Education unions

School funding: don't give comfort to Tory election gimmicks

Submitted by Class Struggle on Fri, 13/09/2019 - 09:11

Patrick Murphy (personal capacity)

On Friday August 30th the Tory government announced an increase in funding for schools over the next 3 years. They spun it as a £14bn increase and Boris Johnson boasted that this would “make sure every child receives a superb education regardless of which school they attend or where they grew up.” In fact school funding will increase by £7.1bn per year but it will take 3 years to reach that figure with a £2.6bn increase in £2020-1, rising to £4.8bn in 2021-2 and then £7.1bn in 2022-3.
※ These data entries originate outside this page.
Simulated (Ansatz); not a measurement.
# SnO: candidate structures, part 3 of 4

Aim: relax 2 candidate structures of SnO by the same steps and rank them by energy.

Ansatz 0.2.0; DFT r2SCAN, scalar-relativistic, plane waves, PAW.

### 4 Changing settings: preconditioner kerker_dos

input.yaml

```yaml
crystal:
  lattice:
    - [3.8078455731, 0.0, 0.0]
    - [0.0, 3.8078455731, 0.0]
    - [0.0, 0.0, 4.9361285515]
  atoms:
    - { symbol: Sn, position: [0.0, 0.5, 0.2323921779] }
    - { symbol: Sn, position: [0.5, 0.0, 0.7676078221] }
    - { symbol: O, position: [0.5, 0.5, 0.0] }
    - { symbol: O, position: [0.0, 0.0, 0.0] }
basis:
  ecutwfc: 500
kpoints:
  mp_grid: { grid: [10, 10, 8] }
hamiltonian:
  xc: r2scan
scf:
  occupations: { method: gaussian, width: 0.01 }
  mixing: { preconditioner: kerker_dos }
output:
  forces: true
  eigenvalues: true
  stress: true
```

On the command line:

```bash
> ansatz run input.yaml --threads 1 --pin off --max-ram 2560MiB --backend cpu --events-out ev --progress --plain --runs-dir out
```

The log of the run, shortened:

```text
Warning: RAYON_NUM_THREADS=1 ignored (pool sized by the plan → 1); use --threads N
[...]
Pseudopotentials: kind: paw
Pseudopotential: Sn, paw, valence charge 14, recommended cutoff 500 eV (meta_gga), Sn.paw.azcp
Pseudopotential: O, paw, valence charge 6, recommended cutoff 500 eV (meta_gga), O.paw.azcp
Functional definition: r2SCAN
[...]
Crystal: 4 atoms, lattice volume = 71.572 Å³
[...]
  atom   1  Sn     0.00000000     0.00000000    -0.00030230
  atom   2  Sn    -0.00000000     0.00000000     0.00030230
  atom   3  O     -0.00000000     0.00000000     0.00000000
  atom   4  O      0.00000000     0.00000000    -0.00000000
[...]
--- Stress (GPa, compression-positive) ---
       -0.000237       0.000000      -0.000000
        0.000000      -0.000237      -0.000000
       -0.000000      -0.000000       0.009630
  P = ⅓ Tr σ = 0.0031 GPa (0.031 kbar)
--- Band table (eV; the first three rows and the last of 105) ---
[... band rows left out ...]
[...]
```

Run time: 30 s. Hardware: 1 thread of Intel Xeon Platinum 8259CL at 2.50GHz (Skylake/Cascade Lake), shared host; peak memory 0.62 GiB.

The funding announcement didn’t come in isolation or without political context. It was part of a wider political agenda which included other promises on education as well as other public services. This agenda was launched as part of Johnson’s preparation for a general election just a few days before his outrageous prorogation of Parliament. Plainly he was looking for some good press coverage before launching a major political battle with his opponents, not only in Parliament but in his own party. It is no exaggeration to say that, should he win that battle, the consequence for education, trade unions and working class people in general would be an unmitigated disaster.

In those circumstances the response of the NEU to the funding announcement was, to say the least, very disappointing. If that seems harsh just consider the responses from some of the key players in the education funding debate.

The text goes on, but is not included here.